Last time, we indexed the titles, the descriptions, and 2-length ngrams from the titles. Now let’s do it again — but this time, we’ll place them into three separate indexes:

{
  "title": {
    "searching": ["a1"],
    "for": ["a1"],
    "humor": ["a1", "a2"],
    "among": ["a1"],
    "clowns": ["a1"],
    "the": ["a2"],
    "role": ["a2"],
    "of": ["a2"],
    "comical": ["a2"],
    "feet": ["a2"],
    "in": ["a2", "a3"],
    "surprising": ["a3"],
    "discoveries": ["a3"],
    "clown": ["a3"],
    "research": ["a3"]
  },
  "description": {
    "about": ["a1"],
    "clown": ["a1", "a2", "a3"],
    "researchs": ["a1"],
    "exciting": ["a1"],
    "insights": ["a1"],
    "into": ["a1"],
    "the": ["a1", "a1", "a3"],
    "humor": ["a1", "a2"],
    "of": ["a1", "a2"],
    "future": ["a1"],
    "how": ["a2"],
    "feet": ["a2"],
    "affect": ["a2"],
    "our": ["a2"],
    "experience": ["a2"],
    "discover": ["a3"],
    "unexpected": ["a3"],
    "findings": ["a3"],
    "that": ["a3"],
    "researchers": ["a3"],
    "have": ["a3"],
    "made": ["a3"]
  },
  "titleNgram": {
    "se": ["a1", "a3"],
    "ea": ["a1", "a3"],
    "ar": ["a1", "a3"],
    "rc": ["a1", "a3"],
    "ch": ["a1", "a3"],
    "hi": ["a1"],
    "in": ["a1", "a2", "a3", "a3"],
    "ng": ["a1", "a1", "a3"],
    "fo": ["a1"],
    "or": ["a1", "a1", "a2"],
    "hu": ["a1", "a2"],
    "um": ["a1", "a2"],
    "mo": ["a1", "a1", "a2"],
    "am": ["a1"],
    "on": ["a1"],
    "cl": ["a1", "a3"],
    "lo": ["a1", "a3"],
    "ow": ["a1", "a3"],
    "wn": ["a1", "a3"],
    "ns": ["a1"],
    "th": ["a2"],
    "he": ["a2"],
    "ro": ["a2"],
    "ol": ["a2"],
    "le": ["a2"],
    "of": ["a2"],
    "co": ["a2", "a3"],
    "om": ["a2"],
    "mi": ["a2"],
    "ic": ["a2"],
    "ca": ["a2"],
    "al": ["a2"],
    "fe": ["a2"],
    "ee": ["a2"],
    "et": ["a2"],
    "su": ["a3"],
    "ur": ["a3"],
    "rp": ["a3"],
    "pr": ["a3"],
    "ri": ["a3", "a3"],
    "is": ["a3", "a3"],
    "si": ["a3"],
    "di": ["a3"],
    "sc": ["a3"],
    "ov": ["a3"],
    "ve": ["a3"],
    "er": ["a3"],
    "ie": ["a3"],
    "es": ["a3", "a3"],
    "re": ["a3"]
  }
}

Let’s adjust the search function. Previously, it accepted an index and a search string, performed a hardcoded tokenization before looking up in the index, and used a hardcoded threshold for how many search tokens had to match in order to include an ID. This time, we’ll parameterize all of those.

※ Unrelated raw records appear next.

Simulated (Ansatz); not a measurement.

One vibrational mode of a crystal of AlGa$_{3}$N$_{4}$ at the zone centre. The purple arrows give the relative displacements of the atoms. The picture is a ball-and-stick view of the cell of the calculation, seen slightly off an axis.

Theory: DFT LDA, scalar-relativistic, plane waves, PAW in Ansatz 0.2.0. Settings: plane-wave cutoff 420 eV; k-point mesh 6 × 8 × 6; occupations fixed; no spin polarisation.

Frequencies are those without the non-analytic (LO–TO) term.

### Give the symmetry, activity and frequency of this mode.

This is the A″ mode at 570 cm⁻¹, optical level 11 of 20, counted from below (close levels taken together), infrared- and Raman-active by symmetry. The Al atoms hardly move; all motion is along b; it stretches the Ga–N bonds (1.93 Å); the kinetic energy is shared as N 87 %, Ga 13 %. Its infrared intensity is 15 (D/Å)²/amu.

function search({index, requiredMatches, tokenizer}, q) {
  var tokens = tokenizer(q);
  var hits = _.flatMap(tokens, t => lookupToken(index, t));
  var results = _.groupBy(hits, r => r.id);
  var n = Math.floor(tokens.length * requiredMatches || 1);

  return Object.keys(results)
    .filter(r => isRelevantResult(results[r], n))
    .map(id => getScoredResult(id, results[id]))
    .toSorted((a, b) => b.score - a.score);
}

To recreate the search from last time, we can call it as such:

search({
  index: index,
  tokenizer: tokenize,
  requiredMatches: 0.8
}, "humor feet");

Searching Across Multiple Indexes

Now that we have multiple indexes, we can perform multiple searches and combine the results. Let’s write a small helper function to assist with this:

function searchAll({queries}, q) {
  var results = _.groupBy(
    _.flatMap(queries, config => search(config, q)),
    r => r.id
  );

  return Object.keys(results)
    .map(id => getScoredResult(id, results[id], 1));
}

This function is quite similar to the search function and works in much the same way, but in practice it performs an OR across all the queries that are passed in. Now we can specify that a search should look in multiple indexes and combine the results:

searchAll({
  queries: [
    {
      index: index.titleNgram,
      requiredMatches: 0.8,
      tokenizer: s => tokenizeNgrams(s, 2)
    },
    {
      index: index.title,
      tokenizer: tokenize
    }
  ]
}, "research humor");

Weighting

Now that we can search by querying the different indexes with different parameters, we can finally introduce weighting. By adding a boost to a query, all matches from that query will be multiplied by that number:

searchAll({
  queries: [
    {
      index: index.titleNgram,
      requiredMatches: 0.8,
      tokenizer: s => tokenizeNgrams(s, 2)
    },
    {
      index: index.title,
      tokenizer: tokenize,
      boost: 20
    },
    {
      index: index.description,
      tokenizer: tokenize,
      boost: 5
    }
  ]
}, "research humor");

Now we’re searching across all indexes, but we give higher weight to matches on whole words, especially those that appear in the title.

Auto-complete

Last time, I mentioned the possibility of using so-called edge ngrams for auto-complete searches. Let’s build one more index:

var index = {
  title: indexDocuments(data, a => tokenize(a.title)),
  description: indexDocuments(data, a => tokenize(a.description)),
  titleNgram: indexDocuments(data, a => tokenizeNgrams(a.title, 2)),
  titleEdgeGrams: indexDocuments(data, a => tokenizeEdgeNgrams(a.title, 2, 15))
};
searchAll({
  queries: [
    {
      index: index.titleEdgeGrams,
      tokenizer: s => tokenizeEdgeNgrams(s, 2, 15)
    }
  ]
}, "the rol");

//=> "The Role of Comical Feet in Humor"

And with that, we’ve got a fairly powerful little search engine in just over 100 lines of plain JavaScript – and that’s even with the three lodash functions inlined, making the code completely dependency-free. Not bad!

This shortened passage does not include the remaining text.